Batman Begins was the first time I saw Alfred in a fatherly role to Bruce. I’d not read any (DC) comics then, so exposure had been from other media. It was well-done there, I thought. Beautiful relationship. I read comics later. Unfortunately, I had difficulty reconciling that that good-father-Alfred would result in a Bruce as emotionally damaged as his comic-book self. I watched a few early eps of Gotham, and thought it worked better there. Alfred had more wrong calls (Bruce’s fight with other kid, etc.) and the entire dynamic (both guardian and employee) was problematic enough that I could easily see Bruce growing up into a very screwed up adult.
The thing in the comics is that Bruce has gotten progressively more emotionally damaged since post-Crisis (probably earlier, but definitely since then). While I haven't read many New52 stories, I can say in the early 2000s, Bruce seemed almost incapable of any sort of healthy relationship. Other times it's ebbed and flowed. He’ll do okay for a while, then not. And as this has happened, Alfred has been more integrated into Bruce’s childhood. As, oddly, was Leslie at one point.
Indeed, in early post-crisis years, at one point Dick even says that he’s healthier because he had the emotional support (in Alfred and Bruce) that Bruce did not have and was not alone as Bruce was. Or something along those lines. And that made a sort of sense.
But I do really like parent!Alfred for Bruce.
Thing is that I also like Bruce and Dick, duo. The way they were in the Golden Age. I like that Bruce took in the child and that he planned to raise him. That he was never going to just make the gesture and put the hard work on Alfred. I'm just not keen on the idea of Bruce taking in Dick, and then Alfred having to clean up his mess and coax Bruce into being a parent. And yeah, I do kind of like Bruce & Dick being the first Bat-fam relationship, as they originally were.
Part of it, too, is that I like Bruce being a good parent to Dick, even as he wasn't to Tim or Cass or Damian at times. Because I feel like Dick, as a character, was developed out of that (particularly in the 1970s and 1980s), and it doesn't work the same if Bruce was the guy he was later (post-crisis self) back earlier (when Dick was a kid).
Now, some have gone with the notion that Bruce was all closed off, grim & gritty, and then was made better by Dick. I get the idea. I think I’ve been told All Star Batman and Robin was supposedly trying to do that. And you know, there’s Batman: Year One. I don't like Miller’s Batman, BTW.
I think I kinda like elements of The Batman cartoon (though much less exaggerated) in the idea that Bruce is actually happy in his early Batman days. He's achieving his goal, he’s cleaning up Gotham. Success is just a few years away. He (like his golden age self) thinks he'll have a life and family one day and retire. Starts at 25, and he’ll be done by 35, he thinks. But then, as the years wear on, he sees only where he's failed instead of where he's succeeded. He sees how far he has to go (in cleaning up Gotham) instead of how far he's come. And he becomes increasingly focused on his goal to the exclusion of other aspects of life. And as this starts to occur (maybe 10 year anniversary of Batman, an age when he thought he'd be done by), Dick is growing up and away from Bruce and developing his own life goals, and that causes conflict, too.

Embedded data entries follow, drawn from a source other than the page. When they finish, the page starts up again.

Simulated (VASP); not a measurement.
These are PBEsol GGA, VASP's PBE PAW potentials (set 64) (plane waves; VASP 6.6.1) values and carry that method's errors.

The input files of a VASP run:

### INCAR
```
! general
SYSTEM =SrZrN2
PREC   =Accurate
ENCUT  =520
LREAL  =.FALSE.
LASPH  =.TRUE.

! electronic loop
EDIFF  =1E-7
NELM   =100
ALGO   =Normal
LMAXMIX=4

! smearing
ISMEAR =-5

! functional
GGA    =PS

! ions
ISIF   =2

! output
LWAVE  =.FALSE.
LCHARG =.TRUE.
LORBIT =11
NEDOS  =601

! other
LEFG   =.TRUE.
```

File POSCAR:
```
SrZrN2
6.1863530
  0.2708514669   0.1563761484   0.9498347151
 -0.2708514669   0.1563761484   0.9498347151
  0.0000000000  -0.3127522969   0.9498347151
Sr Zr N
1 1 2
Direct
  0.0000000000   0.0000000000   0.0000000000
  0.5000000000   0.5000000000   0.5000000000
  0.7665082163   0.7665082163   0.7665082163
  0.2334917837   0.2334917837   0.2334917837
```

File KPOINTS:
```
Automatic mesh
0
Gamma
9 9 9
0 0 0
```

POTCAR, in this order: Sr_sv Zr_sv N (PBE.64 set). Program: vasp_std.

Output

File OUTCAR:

On the other hand, the version where Bruce’s life is indelibly marked by "before" and "after" and almost everything about him switched like the flip of lightswitch in that moment (as seemed to be early Gotham series), has its own sort of appeal. The one where Bruce is profoundly damaged from that moment on, and where being Batman is never a healing or good or cathartic process, but always an unhealthy and damaging manifestation of that trauma (helping others or fighting crime doesn’t help him heal or keep the negative emotions at bay) also has its dramatic appeal. Though I'm not sure a healthy Dick Grayson can be raised that way, and I like a healthy Dick Grayson.
So, while both sides have their strengths, I really have to go with Alfred coming later. Bruce not having that parental support at all as child works better, I think. And I also very much like the idea that Bruce started off as Batman pretty happy. He was in a good place and raised a good kid. But then the years just wore on him.
I also, though, don't like Bruce as he became increasingly abrasive and then abusive to his family. So I'd stop him at late '90s level difficult, before a lot of horrific things he did later, but still after he has plenty of problematic actions to his name. Hoel him there a couple years. Then have him slowly work back to a better place with his family and his own mental health (perhaps using his lost-in-time era for introspection and him to decide he needed that).
Dick, I like in 1980-1986 (maybe up to 1990) and then Dixon years. Before he became philander or an immature air-head and "not a big thinker" (he so was a big thinker in those days, and a brilliant detective, too) or Batman-lite - taking Robin away or lying to his family and hurting them.